DURHAM, N.C. (AP) — The Latest on a sit-in outside the office of Duke University President Richard Brodhead (all times local):
Officials at Duke University say they will continue to negotiate with students occupying the office of school President Richard Brodhead only after they voluntarily leave the building.
A statement issued Monday said closing the Allen Building has caused "a significant disruption to students, faculty, staff and visitors, and cannot continue indefinitely."
The statement said the students have met with Brodhead and other school and faculty leaders. The university said as negotiations continued, it was clear that reaching agreement on the remaining demands from the students will require far more extensive conversation which likely would include other members of the Duke community.
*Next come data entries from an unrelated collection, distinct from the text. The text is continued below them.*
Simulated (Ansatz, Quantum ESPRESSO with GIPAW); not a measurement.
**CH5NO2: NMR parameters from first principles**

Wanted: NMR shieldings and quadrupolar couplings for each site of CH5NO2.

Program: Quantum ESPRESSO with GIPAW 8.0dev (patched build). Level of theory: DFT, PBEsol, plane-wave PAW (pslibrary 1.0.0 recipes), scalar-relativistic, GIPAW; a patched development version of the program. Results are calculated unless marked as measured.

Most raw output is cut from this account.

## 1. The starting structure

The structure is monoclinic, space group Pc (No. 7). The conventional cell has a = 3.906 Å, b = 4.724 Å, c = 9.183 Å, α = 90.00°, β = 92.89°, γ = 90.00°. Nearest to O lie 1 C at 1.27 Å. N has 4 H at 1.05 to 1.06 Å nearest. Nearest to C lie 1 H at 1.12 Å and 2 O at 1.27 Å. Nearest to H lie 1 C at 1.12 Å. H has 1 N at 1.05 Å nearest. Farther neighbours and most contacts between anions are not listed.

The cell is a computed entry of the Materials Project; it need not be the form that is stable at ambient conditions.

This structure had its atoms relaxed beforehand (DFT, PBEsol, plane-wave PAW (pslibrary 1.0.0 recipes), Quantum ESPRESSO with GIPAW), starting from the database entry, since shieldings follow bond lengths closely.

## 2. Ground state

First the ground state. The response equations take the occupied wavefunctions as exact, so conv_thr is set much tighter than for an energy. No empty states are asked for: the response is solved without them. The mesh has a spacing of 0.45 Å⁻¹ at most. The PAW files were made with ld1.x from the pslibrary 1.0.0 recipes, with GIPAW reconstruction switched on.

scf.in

A top Duke University official involved in a dispute with a parking attendant two years ago is apologizing to the woman.
In a statement posted Monday on the school website, Duke executive vice president Tallman Trask III says he apologizes to Shelvia Underwood and that he recognizes that his conduct "fell short of the civility and respectful conduct each member of this community owes to every other."
Students are in the fourth day of a sit-in outside the office of school President Richard Brodhead. They're seeking the dismissal of three administrators, including Trask.
Duke closed the building to the public on Monday.
A lawsuit filed last month by the contract traffic control officer accuses Trask of using a racial slur against her, which Trask denies. In his statement Monday, Trask says the details of what occurred are a matter of disagreement.
Duke University's president is trying to end a sit-in outside his office.
President Richard Brodhead met Sunday with demonstrators, who began their protest Friday inside the university's main administrative building. University spokesman Michael Schoenfeld says nine students have camped in a waiting area outside Brodhead's office.
Duke spokesman Keith Lawrence said Monday that the protesters remain in the building, which is closed to the public.
The protesters say they want three administrators dismissed, including one top executive involved in a dispute with a parking attendant two years ago.
A lawsuit filed last month by the contract traffic control officer accuses Duke executive vice president Tallman Trask III of using a racial slur against her.
Trask denies making any racial comment. He's said the attendant refused to let him park in his usual spot and stepped in front of his car.